A Brad Pitt house, environmentally friendly and energy efficient.  Good on you Brad baby!!  But there just aren't enough of them.
And such strange shapes.
This is called armoring, on a very small scale.  To contain erosion, the COE proposes armoring entire backsides of canals.
The light colored cement is where the canal breached the sea wall.  Our guide said it was the canals, not the levees, that failed and flooded the Lower Ninth Ward.
My simpleton's understanding of the purpose of this pump station on the edge of Lake Pontchartrain, is to pump water out of New Orleans city streets into the canals and ultimately into the lake. 

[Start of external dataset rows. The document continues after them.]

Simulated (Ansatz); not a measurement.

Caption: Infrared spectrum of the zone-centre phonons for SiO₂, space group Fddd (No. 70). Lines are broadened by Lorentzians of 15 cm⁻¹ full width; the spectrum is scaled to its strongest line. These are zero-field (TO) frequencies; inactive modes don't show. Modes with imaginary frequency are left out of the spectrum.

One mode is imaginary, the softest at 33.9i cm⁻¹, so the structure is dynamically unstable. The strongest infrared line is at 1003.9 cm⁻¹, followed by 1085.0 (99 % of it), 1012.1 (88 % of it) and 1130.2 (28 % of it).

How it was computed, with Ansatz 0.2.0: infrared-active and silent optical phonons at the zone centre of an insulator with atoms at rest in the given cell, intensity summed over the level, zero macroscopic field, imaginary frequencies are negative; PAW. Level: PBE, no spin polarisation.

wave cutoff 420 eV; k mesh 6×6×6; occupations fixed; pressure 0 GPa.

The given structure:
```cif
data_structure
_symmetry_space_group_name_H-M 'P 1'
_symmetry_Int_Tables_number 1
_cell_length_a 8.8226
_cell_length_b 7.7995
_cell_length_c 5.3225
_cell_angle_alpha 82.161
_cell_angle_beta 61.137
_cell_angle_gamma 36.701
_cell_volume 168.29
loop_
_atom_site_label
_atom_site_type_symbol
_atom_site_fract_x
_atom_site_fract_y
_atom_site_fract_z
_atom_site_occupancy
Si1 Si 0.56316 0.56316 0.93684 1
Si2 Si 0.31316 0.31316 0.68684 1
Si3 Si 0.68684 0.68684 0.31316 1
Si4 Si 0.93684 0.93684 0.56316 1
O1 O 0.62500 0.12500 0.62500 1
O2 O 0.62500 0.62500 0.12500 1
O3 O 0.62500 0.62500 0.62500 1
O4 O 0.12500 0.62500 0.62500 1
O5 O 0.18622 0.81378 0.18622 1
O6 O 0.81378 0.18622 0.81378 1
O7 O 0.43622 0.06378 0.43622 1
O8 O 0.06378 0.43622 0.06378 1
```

For a better understanding of how the locks, pumps, floodgates, sea walls, levees and canals are all interwoven, you might find this Corps of Engineers website of interest:

I could sit on the banks of the Mississippi all day and not for one minute be bored. The Port of New Orleans is a general cargo port, it's a cruise port, it's the center of a global marketplace.  It has cruise and cargo terminals, marshalling yards, cold storage, fuel docks, truck traffic roadways, six railroad lines and dozens of "services" such as ship chandleries, hazardous waste, fumigating, and cleaning services.  It is the center of a 14,500 mile inland waterway system, and the Mississippi River is where 500 million tons of cargo is moved each year. Count 'em...500 MILLION TONS of cargo!!  And if you ever see a picture of a blue Mississippi River, it's probably been Photoshopped!
Tugs tug, tugs snug, tugs nudge, tugs push and pull and tow.  I love tugs!  They remind me of shepherding dogs, directing, aiming and maneuvering.
This one is pushing nine containers.

A ship from Istanbul taking on supplies.

This mighty river isn't just about mobility.  It's lined with industrial plants, refineries, docks, wharves, warehouses, parks and monuments, casinos and neighborhoods.
Petroleum Processing
Moving coal
Moving sugar

This photograph of one of New Orleans' famous above-ground cemeteries has no relevance here -- I just didn't know where else to put it!!  These cemeteries  are so famous there are specialized tours to some of them and, of course, they are haunted!